Goldman Sachs Group hiked its three-month projection for corn prices by 11 percent and raised its six-month outlook as well, saying demand from ethanol makers and livestock producers is running stronger than government predictions even amid tight grain supplies.
Corn futures may reach $6.85 a bushel over the next three months, up from a $6.15 target a month ago, Goldman Sachs said in an agriculture markets update released Nov. 10. The New York-based bank said corn could hit $6.50 over the next six months, up from $6.15 in a previous outlook.
In a Nov. 9 report, the U.S. Department of Agriculture said the nation’s corn harvest will be about 1 percent smaller than the agency estimated in October. While the USDA resolved uncertainty over the size of the U.S. crop, “demand uncertainty remains high for the 2011-12 marketing year, especially for corn,” Goldman Sachs said.
The USDA “raised many questions on U.S. domestic corn demand,” Goldman Sachs analysts led by Damien Courvalin said. The analysts said they adopted the USDA’s reduced corn supply outlook, but see prices rising in part because many livestock are still profitable with cattle and hog markets near all-time highs.
“We continue to expect stronger U.S. domestic corn demand, especially in coming months,” Goldman Sachs analysts said. Although the analysts expect livestock consumption to decline next year as chicken and beef industries cut back, they believe feed demand will be higher than the USDA estimated.
“Cattle and hog margins remain positive at current corn prices, pointing to near-term strength in feed demand,” Goldman Sachs said. “This strength in feed demand was illustrated by the stronger-than-expected September cattle placements.”
“Further, we still see risks that the surprisingly low level of U.S. corn feed demand in 2010-11 may have been underestimated,” the analysts said.
In a separate Nov. 9 report, USDA lowered estimated feed and residual use for corn to 4.6 billion bushels for the 2011-12 marketing year, down 4 percent from 2010-11 and the lowest figure for that category since 4.46 billion bushels in 1989-90.
U.S. corn inventories at the end of the 2011-12 marketing year Aug. 31 will total 843 million bushels, the USDA said, down 25 percent from 2010-11 and the lowest amount of the grain on hand prior to a new harvest since 1996.
Goldman Sachs also said it expects ethanol distillers to use more corn than the USDA forecast, even with a tax credit encouraging use of the fuel additive expiring at the end of this year.
“We believe that ethanol production will remain strong until year-end as producers and exporters try to capture both the current elevated producer margins as well as the blender credit before its expiration,” Goldman Sachs said. “Further, continued strong ethanol exports in 2012 would create upside risk to our corn grind for ethanol forecast.”

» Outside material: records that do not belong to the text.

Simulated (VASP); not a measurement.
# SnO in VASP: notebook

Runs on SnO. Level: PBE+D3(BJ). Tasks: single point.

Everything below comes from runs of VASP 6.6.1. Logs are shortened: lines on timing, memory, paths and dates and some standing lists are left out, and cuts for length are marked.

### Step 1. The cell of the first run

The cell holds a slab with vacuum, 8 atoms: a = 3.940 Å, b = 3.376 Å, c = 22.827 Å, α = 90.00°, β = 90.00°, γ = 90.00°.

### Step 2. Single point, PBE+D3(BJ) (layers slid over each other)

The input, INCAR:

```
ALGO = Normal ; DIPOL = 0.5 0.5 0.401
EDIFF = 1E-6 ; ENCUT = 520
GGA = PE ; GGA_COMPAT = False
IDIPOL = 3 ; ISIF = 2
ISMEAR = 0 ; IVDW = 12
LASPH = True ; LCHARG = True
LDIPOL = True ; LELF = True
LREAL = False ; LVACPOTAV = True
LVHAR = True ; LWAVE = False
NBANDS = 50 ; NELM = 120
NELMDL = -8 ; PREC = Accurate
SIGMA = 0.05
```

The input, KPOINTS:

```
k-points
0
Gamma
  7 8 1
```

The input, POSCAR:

The corn market’s upside will probably be “capped,” Goldman Sachs said, as prices above $7 a bushel would achieve “significant demand destruction” both in feed and export demand and would prompt farmers to sell this year’s harvest.
Over the next 12 months, corn may drop toward $5.50, unchanged from a previous forecast, Goldman Sachs said.
In trading Nov. 11, corn futures for December delivery traded on Chicago-based CME Group fell 7 cents to $6.38 ½ a bushel, down 2.6 percent on the week for the contract’s first drop in the past six weeks. March corn fell 7 cents to $6.47 ¾.
Goldman Sachs analysts projected a cattle futures price target at $1.20 a pound for the next three months and $1.30 for the next six months, unchanged from their previous outlook, which was released Oct. 4. The three- and six-month targets for lean hog futures were left unchanged at 95 cents a pound for both.
On Nov. 11, December live cattle futures fell 1.05 cents to $1.2055 a pound, down 3.7 percent this week. December lean hog futures rose 0.7 cent to 86.45 cents a pound, down 0.5 percent on the week.
Goldman Sachs is one of the world’s biggest commodity traders. As of the end of August, Goldman Sachs held almost $23.2 billion in customer funds, the most among futures commission merchants and retail foreign exchange dealers tracked by the U.S. futures industry regulator.